KABUL, Afghanistan — A senior Afghan official said security forces rescued seven foreigners working for the International Red Cross on Wednesday after a two-hour-long gun battle with insurgents at a guest house in the eastern city of Jalalabad.
Interior Ministry spokesman Sediq Sediqi said the three women and four men were safe after police killed an insurgent who had remained holed up inside the compound. He said one of the male aid workers was lightly wounded.
The other of the two assailants had detonated a suicide vest at the building's gate at the beginning of the attack, killing an Afghan security guard, Sediqi said.
Security forces were searching surrounding buildings in case any other attackers were involved and managed to escape, he added.

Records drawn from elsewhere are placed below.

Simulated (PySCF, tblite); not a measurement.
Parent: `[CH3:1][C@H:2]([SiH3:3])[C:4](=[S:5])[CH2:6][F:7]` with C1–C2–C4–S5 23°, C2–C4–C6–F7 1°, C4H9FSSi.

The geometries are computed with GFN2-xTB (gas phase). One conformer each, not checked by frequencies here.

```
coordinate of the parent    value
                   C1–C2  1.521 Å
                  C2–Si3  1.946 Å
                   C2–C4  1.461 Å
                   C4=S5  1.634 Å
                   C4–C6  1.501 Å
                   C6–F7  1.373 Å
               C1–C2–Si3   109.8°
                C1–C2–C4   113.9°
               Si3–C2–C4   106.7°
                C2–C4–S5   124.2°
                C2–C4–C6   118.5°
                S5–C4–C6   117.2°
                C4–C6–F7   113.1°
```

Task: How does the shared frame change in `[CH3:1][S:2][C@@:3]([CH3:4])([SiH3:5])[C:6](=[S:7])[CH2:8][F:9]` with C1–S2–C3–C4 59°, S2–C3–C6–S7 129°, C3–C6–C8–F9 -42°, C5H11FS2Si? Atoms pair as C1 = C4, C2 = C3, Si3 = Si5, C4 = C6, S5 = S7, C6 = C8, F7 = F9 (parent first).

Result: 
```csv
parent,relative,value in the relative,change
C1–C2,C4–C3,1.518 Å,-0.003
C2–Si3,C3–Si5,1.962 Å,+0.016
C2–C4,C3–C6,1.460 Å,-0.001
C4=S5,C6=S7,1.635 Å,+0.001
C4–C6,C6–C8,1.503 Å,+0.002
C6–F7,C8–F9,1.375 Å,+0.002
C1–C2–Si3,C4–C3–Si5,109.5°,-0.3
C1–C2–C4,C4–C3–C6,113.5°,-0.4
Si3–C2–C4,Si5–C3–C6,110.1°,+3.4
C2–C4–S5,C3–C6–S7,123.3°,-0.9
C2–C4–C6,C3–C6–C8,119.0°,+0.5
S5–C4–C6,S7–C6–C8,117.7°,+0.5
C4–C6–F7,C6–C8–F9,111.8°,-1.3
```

A spokesman for the Red Cross in Afghanistan, Abdul Hasib Rahimi, said all organization's foreign staff that were inside the compound are safe. He said they were checking to see if any Afghan staffers were there at the time, but added that local employees had left for the day an hour before the attack. The foreigners live in the compound, he added.
A total of 35 Red Cross staff, including the seven foreigners, work at the facility, he said.
"We contacted our foreigners, they are safe. We are now contacting Afghan staff," Rahimi said.
Sediqi said Afghan forces arrived at the scene of the attack shortly after the suicide bombing at the door, which had cleared the way for the other attacker to enter.
"As a result of the shooting exchange the gunman was killed and all seven foreigners who were inside the building were rescued safely. Only one foreigner has minor injuries to his leg, but the six others are unharmed. Right now the security situation is under control," Sediqi said.
The attack in the eastern city of Jalalabad is the second major assault against an international organization in five days. Militants launched a similar operation against a U.N.-affiliated group in Kabul last week that killed three people.
There was no immediate claim of responsibility, and it is unclear why insurgents would want to target the Red Cross, which not only carries out humanitarian work around Afghanistan but also is the conduit for families to communicate with detainees taken off the battlefield, including the Taliban.
The Red Cross warned last month that security was deteriorating across Afghanistan as militants flood the battlefield and conduct attacks in what could be the most important spring fighting season of the nearly 12-year-old war.
The violence comes just five days after Taliban gunmen backed by a suicide car bomber attacked the Kabul offices of the International Organization for Migration, killing two Afghan civilians and a police officer. The assault sparked an hours-long street battle and left another 17 wounded, including seven IOM staff members.
The IOM is a U.N.-affiliated agency assisting returning Afghan migrants as well as those displaced by fighting.
The Taliban quickly claimed responsibility for the attack on the IOM guest house in an upscale neighborhood of Kabul, a relatively uncommon operation by the group targeting an international aid organization.
The Taliban and other militants have unleashed a wave of bombings and assassinations around the country, testing the ability of the Afghan security forces to respond with reduced help from international forces, who have begun a withdrawal that will see most foreign troops gone by the end of 2014.
This year is crucial for Afghanistan as the U.S.-led coalition is expected to hand over most security responsibilities in the country to its own security forces, sometime in the late spring. Foreign military forces are then expected to begin a massive withdrawal of forces that will culminate at the end of next year.
Earlier, seven insurgents wearing police uniforms and bomb-laden vests attacked a government compound in Panjshir, a usually secure province in eastern Afghanistan. One police officer was killed and another was wounded.
The Taliban, which claimed responsibility for the attack, has ramped up its assaults on government forces and officials since launching its spring fighting campaign earlier this month. While the attacks have grown more frequent in many parts of Afghanistan, Wednesday's violence was of note because it took place in in eastern Panjshir province, a normally peaceful area in a valley that was the heart of the anti-Taliban resistance until the U.S. invasion in late 2001.
Governor Kramuddin Karim said the attackers targeted the government complex in the provincial capital of Bazarak, and that all seven militants were killed.
Taliban spokesman Qari Yousef Ahmadi claimed responsibility for the attack in an email to journalists.
Provincial police chief Qasim Jangalbagh said the insurgents were wearing police uniforms, and that three of the attackers blew themselves up and four were killed by police during the assault. The government complex was empty because of the early hour, Jangalbagh said.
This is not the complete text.